After years of preparation, Endeavor is set to make its formal Wall Street debut on Sept. 27, when its stock will begin trading on the New York Stock Exchange.

Endeavor has targeted Sept. 26 for the final pricing of its shares. The stock will trade publicly the following day. Earlier this week, Endeavor said its IPO pricing of shares would land between $30 and $32. The stock will trade under the ticker symbol EDR.

Endeavor chiefs Ari Emanuel and Patrick Whitesell tell the Endeavor origin and growth story in a new 31-minute video designed to drum up support among investors for the IPO.

The video also features Endeavor president Mark Shapiro, chief marketing officer Bozoma Saint John, human resources chief Kerry Chandler and chief financial officer Jason Lublin. The parent company of WME, IMG, UFC and other assets is planning the first IPO involving a talent agency in more than 40 years.

Endeavor executives emphasize the company’s growth potential and its continued appetite for M&A activity as drivers for the IPO.

“We’re going public to be more nimble and responsive for our clients and for us, and to give us capital and currency for M&A, which has and will continue to be central to our strategy,” Lublin says.

Endeavor’s expansion into content production and distribution operations — a source of friction for the company amid the current battle between the WGA and major talent agencies — was spurred by concerns that industry consolidation would eventually hurt the creative community, Whitesell says.

“We saw this disruption happening. Premium content was going to be more important than ever and that distribution was going to be commoditized,” says Whitesell, executive chairman of Endeavor. “If we could build a company to navigate all of that, we’d be in a position to help ourselves and our clients make more money than ever before.”

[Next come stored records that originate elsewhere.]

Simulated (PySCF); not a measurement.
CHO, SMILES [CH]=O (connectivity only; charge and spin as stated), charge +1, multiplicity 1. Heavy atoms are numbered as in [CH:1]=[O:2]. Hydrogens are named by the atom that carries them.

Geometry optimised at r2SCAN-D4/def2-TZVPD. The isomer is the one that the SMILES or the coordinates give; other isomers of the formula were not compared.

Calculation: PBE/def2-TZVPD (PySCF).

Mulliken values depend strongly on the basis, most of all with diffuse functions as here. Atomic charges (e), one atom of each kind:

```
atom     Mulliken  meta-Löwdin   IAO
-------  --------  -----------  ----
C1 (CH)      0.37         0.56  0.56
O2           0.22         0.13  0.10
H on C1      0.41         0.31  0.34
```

Emanuel, Endeavor’s CEO, details the epiphany he had to launch Endeavor as a talent agency after he was hit by a flat-bed truck while crossing the street after a client meeting in 1993, when he was working as a talent agent at ICM. Eighteen months later, in March 1995, Emanuel and three other ICM agents left and Endeavor was born.

“I wiggled my fingers and I wiggled my toes and realized I wasn’t paralyzed,” Emanuel says. He recalled thinking in that scary moment: “Life is not a dress rehearsal. It could end quickly. You’d better get started,” he says. 

Whitesell discusses his path to becoming a talent agent that began in his small-town home in Iowa and his love of movies. Whitesell met Emanuel in his first day on the job in the mailroom of InterTalent Agency, where Emanuel was a junior agent. Whitesell eventually moved on to CAA. After Endeavor launched, Emanuel called Whitesell every day at around 6:30 a.m. until he persuaded him to join Endeavor in early 2001.

Shapiro also tells a colorful story of his first meeting with Emanuel, which came on a long flight when Shapiro was heading content for ESPN. After Emanuel saw Shapiro typing away on his computer for three hours straight, he ordered the man sitting next to Shapiro to move to another seat so that Emanuel could question Shapiro about what he was doing.

Lublin touts Endeavor’s revenue and adjusted earnings before interest, taxes and amortization growth since 2016. Endeavor’s financial disclosures earlier this year generated mixed reviews from Wall Street as the company deals with the impact of a string of acquisitions. In the video, Lublin emphasizes the company’s 24% compound annual growth rate for revenue since 2016, hitting $3.6 billion in 2018. Adjusted EBITDA growth over the same period is also 24% to $551 million last year.

For the first half of 2019, Lublin cites more than $2 billion in revenue, up 36% over the year-ago period, and 21% year-over-year growth in adjusted EBITDA to $250 million.

The video details Endeavor’s breadth and depth with well-established assets including UFC and IMG and startup ventures such as Endeavor Audio and an online education initiative. Endeavor’s link to talent relationships via WME and IMG gives the company a competitive edge, or as Emanuel describes it: “A bird’s eye view on a global basis to know what’s out there.”

Saint John, who joined Endeavor last year after stints at Uber and Apple, said she was drawn to the company in part because of its culture of risk-taking. The company’s 7,000 employees are “empowered with the ability to try new things,” she says. “If you fail, that’s OK, just hurry up and get to the next thing.”

Toward the end of the video, Emanuel displays his trademark bravado in sizing up his competition in the various sectors where Endeavor is active: entertainment, sports, fashion, marketing, advertising and content sales. Because Endeavor’s operations encompass so many different areas of media and entertainment, he warns his competitors: “I’m way out in front of you by miles and miles.”